More on the Word “So” — Even If We Don’t Even Want to Go There Again

Facebook had a couple of interesting questions/examples on “so.” SO I thought it would be good to take a look at them. This is my answer to the questions about the word “so” in the FB sentence below.

…If, after a question has been posed to you, you have any question relating to what is being inquired about, please tell me before you answer the question. So just make sure you understand what you’re answering before you answer it.
“So” is both a subordinate conjunction, which begins a dependent clause (which we are not discussing here), and a conjunctive adverb, which begins a brand-new sentence, that is, an independent clause. The sentence above that begins with “so” is an independent clause, not a dependent clause. It is a command form. Therefore, the word “so” has a period or a semicolon in front of it.
…The reporter’s only able to transcribe audible responses, so things that can be heard.
In the example above, “things” is an appositive to “responses.” The word “so” does not have a complete sentence after it even though it probably means “therefore.” There is a comma in front of it.
…He arrived at 5:00; so he missed the meeting.
…He arrived at 5:00, so missed the meeting.

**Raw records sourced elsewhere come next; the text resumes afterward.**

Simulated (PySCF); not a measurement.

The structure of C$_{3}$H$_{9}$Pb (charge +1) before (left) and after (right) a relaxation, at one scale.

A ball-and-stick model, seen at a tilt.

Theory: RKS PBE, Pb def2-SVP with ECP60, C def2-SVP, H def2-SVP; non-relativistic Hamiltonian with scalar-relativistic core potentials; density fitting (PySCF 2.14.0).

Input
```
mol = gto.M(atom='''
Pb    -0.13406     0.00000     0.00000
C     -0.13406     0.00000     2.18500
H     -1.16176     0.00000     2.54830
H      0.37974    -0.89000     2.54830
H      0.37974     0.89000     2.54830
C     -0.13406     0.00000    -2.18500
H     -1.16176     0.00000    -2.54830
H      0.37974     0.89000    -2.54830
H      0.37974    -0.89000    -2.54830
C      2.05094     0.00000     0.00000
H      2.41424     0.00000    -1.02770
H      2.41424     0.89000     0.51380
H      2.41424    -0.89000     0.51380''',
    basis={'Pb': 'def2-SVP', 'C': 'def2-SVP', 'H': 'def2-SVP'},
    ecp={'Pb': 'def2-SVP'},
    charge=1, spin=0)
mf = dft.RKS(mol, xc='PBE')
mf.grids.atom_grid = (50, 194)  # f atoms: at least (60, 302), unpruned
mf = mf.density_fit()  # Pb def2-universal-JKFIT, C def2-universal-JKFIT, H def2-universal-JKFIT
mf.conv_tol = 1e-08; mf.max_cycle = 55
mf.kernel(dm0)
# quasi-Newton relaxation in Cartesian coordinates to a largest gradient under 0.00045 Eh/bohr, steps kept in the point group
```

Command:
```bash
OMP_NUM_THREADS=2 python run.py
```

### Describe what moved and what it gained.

…I am out of the office today; so I will call you tomorrow.
…I am out of the office today, so will call you tomorrow.

Happy punctuating!


Watch Out for the Run-On

Remember that, even though there are little short sentences, they are still sentences if they have their own subject and verb and can stand alone. Punctuating them with a comma creates a run-on.

…That’s right. He was long overdue for the visit.
…Let’s see. I think it was May.
…He’s an adult. He needs to get a job.

…He works on Saturdays during the school year. He is not available.
…We mailed them out on a Monday. It was fine.
…She may have wanted more than that. I don’t know.

Would these be good places for a semicolon? No. The semicolon works only when the ideas are really closely related or the construction is parallel.

…He is at home; he is not at work.
…She likes to read; he likes to fish.

Happy punctuating!


A Different Meaning for the Period or Semicolon Before “Is That Correct?”

Deciding to use a period versus a semicolon before “Is that correct?” and expecting your reader to distinguish that they mean something different is an exercise in extreme subtlety. This distinction has been pushed around out there for a long time.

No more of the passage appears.